McKinney, who won the combined gold medal in the World Alpine Ski Championships last February at Vail, Colo., underwent a five-hour operation at South Lake Tahoe late last month, after which Dr. Richard Steadman said: “Although as knee injuries go, this is a real serious one, everything went together well, and I’m encouraged. We’re going to take it one step at a time, but her season has definitely ended.”

The schedule at Park City, which will be one of the Alpine venues if Salt Lake City’s bid for the 1998 Winter Olympics is successful, calls for the men’s giant slalom today, followed by the women’s giant slalom Friday, the women’s slalom Saturday and the men’s slalom Sunday.

The men will move to Waterville Valley, N.H., for a giant slalom next Wednesday, then to Mont Sainte Anne, Quebec, for a slalom and giant slalom Dec. 2-3, before flying off to Europe.

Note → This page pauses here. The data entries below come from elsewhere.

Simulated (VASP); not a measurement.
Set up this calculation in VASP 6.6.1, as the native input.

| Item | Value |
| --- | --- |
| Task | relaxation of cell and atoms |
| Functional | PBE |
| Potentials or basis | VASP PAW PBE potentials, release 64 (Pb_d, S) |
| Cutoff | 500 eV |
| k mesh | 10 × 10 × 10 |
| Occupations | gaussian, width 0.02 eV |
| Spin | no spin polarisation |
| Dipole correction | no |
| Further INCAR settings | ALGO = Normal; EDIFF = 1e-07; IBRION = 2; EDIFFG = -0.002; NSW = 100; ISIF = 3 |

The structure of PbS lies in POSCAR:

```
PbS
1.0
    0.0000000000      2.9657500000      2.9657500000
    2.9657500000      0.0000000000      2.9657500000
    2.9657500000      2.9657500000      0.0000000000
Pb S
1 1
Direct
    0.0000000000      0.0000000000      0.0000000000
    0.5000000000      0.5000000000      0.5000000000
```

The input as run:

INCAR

The women will make three other North American stops--at Vail for a giant slalom and super-G Dec. 2-3; at Steamboat, Colo., for a downhill, slalom and combined Dec. 9-10, and at Panorama, B.C., for two downhills Dec. 16-17.

Skiing Notes

If you’ve been planning to ski over the Thanksgiving holidays, forget it. Mammoth Mountain has one to two feet of snow with just a few of its lifts operating, and two resorts are open near Lake Tahoe--Boreal and Alpine Meadows--but they’re also offering only extremely limited skiing. . . . Utah isn’t much better off, with Brighton the lone ski area definitely going. . . . Colorado lists A-Basin, Aspen Mountain, Beaver Creek, Breckenridge, Copper Mountain, Crested Butte, Keystone, Loveland, Steamboat, Telluride, Vail and Winter Park as partially operational.